I am trying to implement this loos function weighted_loss, as a custom objective in XGBoost, using the sklearn XBGClassifier wrapper, as follows:
def weighted_binary_cross_entropy(dtrain, pred):
# assign the value of imbalanced alpha
imbalance_alpha = 90
# retrieve data from dtrain matrix
print('!!!!')
label = dtrain.get_labe() ### BUG intentionally added here
# compute the prediction with sigmoid
sigmoid_pred = 1.0 / (1.0 + np.exp(-pred))
# gradient
grad = -(imbalance_alpha ** label) * (label - sigmoid_pred)

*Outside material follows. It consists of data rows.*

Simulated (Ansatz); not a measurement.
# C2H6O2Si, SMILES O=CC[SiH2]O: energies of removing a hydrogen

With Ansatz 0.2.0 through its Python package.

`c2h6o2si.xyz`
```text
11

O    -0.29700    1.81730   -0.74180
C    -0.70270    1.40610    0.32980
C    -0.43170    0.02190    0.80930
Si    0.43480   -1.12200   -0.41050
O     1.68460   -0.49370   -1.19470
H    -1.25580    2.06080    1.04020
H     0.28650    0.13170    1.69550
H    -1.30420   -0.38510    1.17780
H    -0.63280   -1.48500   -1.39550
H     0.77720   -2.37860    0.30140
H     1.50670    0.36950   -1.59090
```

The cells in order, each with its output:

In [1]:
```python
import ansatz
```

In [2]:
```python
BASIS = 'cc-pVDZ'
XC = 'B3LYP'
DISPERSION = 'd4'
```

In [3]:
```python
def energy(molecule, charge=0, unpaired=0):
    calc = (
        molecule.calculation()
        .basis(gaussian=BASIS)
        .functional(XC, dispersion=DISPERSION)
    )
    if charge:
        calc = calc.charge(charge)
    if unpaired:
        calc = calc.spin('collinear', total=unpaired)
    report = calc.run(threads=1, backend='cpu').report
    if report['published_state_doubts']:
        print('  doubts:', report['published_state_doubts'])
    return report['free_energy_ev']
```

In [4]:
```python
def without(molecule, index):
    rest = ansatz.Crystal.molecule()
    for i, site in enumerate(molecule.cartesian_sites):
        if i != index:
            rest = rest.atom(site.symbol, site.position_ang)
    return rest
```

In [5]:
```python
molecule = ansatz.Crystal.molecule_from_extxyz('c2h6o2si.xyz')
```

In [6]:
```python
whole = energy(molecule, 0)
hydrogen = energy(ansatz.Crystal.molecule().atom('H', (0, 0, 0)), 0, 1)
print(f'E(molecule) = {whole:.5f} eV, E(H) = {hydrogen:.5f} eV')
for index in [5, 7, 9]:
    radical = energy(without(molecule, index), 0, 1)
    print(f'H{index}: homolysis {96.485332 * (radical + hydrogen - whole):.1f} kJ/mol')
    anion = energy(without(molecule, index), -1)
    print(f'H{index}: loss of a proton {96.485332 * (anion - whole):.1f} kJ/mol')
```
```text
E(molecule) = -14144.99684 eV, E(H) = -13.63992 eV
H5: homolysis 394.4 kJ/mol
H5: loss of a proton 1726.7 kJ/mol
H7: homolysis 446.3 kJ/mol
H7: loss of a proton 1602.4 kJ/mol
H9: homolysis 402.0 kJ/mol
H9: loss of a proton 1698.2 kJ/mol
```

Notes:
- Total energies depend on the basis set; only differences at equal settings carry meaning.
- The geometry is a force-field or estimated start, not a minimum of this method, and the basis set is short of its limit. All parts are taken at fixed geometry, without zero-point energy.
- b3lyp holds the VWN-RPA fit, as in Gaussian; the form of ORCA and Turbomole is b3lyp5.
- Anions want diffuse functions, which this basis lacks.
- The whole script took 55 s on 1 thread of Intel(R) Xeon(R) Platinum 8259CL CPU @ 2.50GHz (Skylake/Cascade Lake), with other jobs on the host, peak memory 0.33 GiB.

hess = (imbalance_alpha ** label) * sigmoid_pred * (1.0 - sigmoid_pred)
return grad, hess
xgb_test=XGBClassifier(obj=weighted_binary_cross_entropy).fit(X_trainnorm.to_numpy(), y_train.to_frame().to_numpy())
y_pred=xgb.predict(X_testnorm)
However, it seems to not be using weighted_binary_cross_entropy, since I put in the print statement and purposely added in a bug by dropping the l
in label.
I've seen several posts about confusion wrt obj
versus objective
.
I noticed that for binary classification, use of obj
supposedly only uses the default, so I tried this:
xgb_test=XGBClassifier(objective=weighted_binary_cross_entropy).fit(X_trainnorm.to_numpy(), y_train.to_frame().to_numpy())
but when I run it, I get:
'numpy.ndarray' object has no attribute 'get_label'
I dug into the main module where I grabbed the custom loss function from, and see that dtrain is an xgb.DMatrix object (see dtrain defined here). Do I need to convert the numpy object to a DMatrix or is there a way to just use numpy arrays, espcially since the code snippet uses the native train
method as opposed to the sklearn fit
method.
Any insight to this would be most welcome.